In the video above, Build-A-Bear CEO Sharon Price John ’94 discusses her experiences as a student at Columbia Business School, her new book, and offers insights on business leadership.

For a transcript of the video, read below:


CBS: Tell us about your experience at CBS.

Sharon Price John: I chose to come to Columbia for reasons that might have been different from a lot of students at the time. I had been in more of a creative industry, the advertising industry in New York, and the experiences that I'd had with best in class clients -- M&M, Mars, Hershey -- at two different agencies really piqued my curiosity to the client side; the broader aspects of business, not just the marketing and advertising side. And I felt like I needed to have more of that traditional background to be able to make that leap to the client side.

That's where Columbia fits the bill. I learned the language of business. I learned a tremendous amount about the finance side, and accounting. I'd never even had an accounting class, so you can imagine starting Columbia where there's already a lot of CPAs in the actual business school. So I was doing a lot of racing to catch up on some of those harder core, linear sides of the business. But it's been invaluable for me, and I don't believe that I would be able to do what I have been able to do without achieving that goal.

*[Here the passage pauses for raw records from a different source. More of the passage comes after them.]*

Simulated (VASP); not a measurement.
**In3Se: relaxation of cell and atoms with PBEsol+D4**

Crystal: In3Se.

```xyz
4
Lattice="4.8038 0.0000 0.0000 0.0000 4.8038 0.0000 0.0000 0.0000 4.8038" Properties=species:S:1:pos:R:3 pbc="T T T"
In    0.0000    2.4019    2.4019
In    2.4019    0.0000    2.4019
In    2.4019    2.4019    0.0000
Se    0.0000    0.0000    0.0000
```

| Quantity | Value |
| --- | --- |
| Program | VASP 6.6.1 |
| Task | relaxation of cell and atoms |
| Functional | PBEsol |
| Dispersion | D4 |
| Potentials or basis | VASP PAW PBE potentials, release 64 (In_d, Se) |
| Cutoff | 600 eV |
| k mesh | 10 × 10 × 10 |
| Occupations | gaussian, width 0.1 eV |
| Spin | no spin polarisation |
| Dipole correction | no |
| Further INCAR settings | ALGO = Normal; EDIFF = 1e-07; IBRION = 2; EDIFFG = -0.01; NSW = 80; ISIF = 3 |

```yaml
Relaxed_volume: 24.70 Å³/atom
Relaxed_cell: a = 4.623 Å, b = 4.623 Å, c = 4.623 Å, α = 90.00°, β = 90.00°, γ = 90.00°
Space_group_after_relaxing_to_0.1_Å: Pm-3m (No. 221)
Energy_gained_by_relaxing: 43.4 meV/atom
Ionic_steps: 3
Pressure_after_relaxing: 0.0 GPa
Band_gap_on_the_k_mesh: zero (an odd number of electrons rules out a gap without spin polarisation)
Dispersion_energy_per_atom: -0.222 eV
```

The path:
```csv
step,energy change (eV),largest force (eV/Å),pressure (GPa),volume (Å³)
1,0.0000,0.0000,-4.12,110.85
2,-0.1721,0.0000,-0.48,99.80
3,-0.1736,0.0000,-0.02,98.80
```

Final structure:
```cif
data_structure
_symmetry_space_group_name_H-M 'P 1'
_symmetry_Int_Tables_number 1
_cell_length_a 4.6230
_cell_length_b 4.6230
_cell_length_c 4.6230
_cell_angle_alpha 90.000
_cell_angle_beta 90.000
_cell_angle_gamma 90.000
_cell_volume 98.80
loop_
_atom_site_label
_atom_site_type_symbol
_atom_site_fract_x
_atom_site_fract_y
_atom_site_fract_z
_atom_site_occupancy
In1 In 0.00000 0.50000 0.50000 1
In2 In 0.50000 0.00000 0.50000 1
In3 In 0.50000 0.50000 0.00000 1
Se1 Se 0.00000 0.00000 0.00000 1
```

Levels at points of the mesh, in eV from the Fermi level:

CBS: What do you think of the new Manhattanville campus?

Price John: The new facility in Manhattanville is absolutely gorgeous. It's impressive. It is what Columbia Business School deserves, given the credibility of the school itself. I'm so energized by the possibilities of of where this could go.

CBS: What has changed since you were a student?

Price John: It's great to see that Columbia is keeping up with the demands of the time and with what students need today. I think that so much of what we learned, of course, was appropriate for the time, maybe even in specific learning sectors and functional areas. And we were checking a lot of boxes, which was traditional for a MBA that many years ago. But now students really need to be exposed to more of an entrepreneurial penchant -- fresh ways to think about innovative constructs. Breaking down old traditions about what could work and might not work.

This generation of graduates is going to help lead us to so much change and evolution that we really, really need in the world right now. Whether that's the way we engage with the broader community and the workplace, or how we engage with our environment. And I think that type of innovation and entrepreneurial thinking, and the willingness to challenge and question and have those open forum discussions with some of the best minds, and great training, is where we're going to have to go.

CBS: Tell us about your new book.

Price John: The book is called Stories and Heart: Unlock the Power of Personal Stories to Create a Life You Love.

I can't say that I had always thought that I would write a book, but I was approached by Forbes to do so, and they wanted me to do a business book. But I didn't want to write a business book. Well then they asked me to write a personal book, and I didn’t want to write a personal book. I’m not ready to write my autobiography -- I’m not old enough yet! So I thought that some combination of those things might be interesting -- of different events that had happened in my life, and how those events molded and changed and influenced my life. And then combine that with a lot of data and research that supports some of the things that I was thinking in that moment.

CBS: What career advice do you have for current CBS students?

Price John: A lot of people ask me about career advice that I can provide to students. And even though this is age-old advice, I'm going to stand behind it: you really do have to pick something that you love. You have to really think about a way to weave your career and your life together instead of this old school work-life balance, as if there’s some big bifurcation between those two constructs. If you truly love what you're doing it doesn't feel so much like work. It will take the same amount of time and energy and effort for you to be successful in whatever you choose to endeavor.

There's something about loving what you're doing, where you believe that there is a bigger outcome, a goal that is bigger than yourself, that is energizing. You will wake up every day ready to put your feet on ground, ready to get moving. And that is so much more empowering than something that you believe is just a job.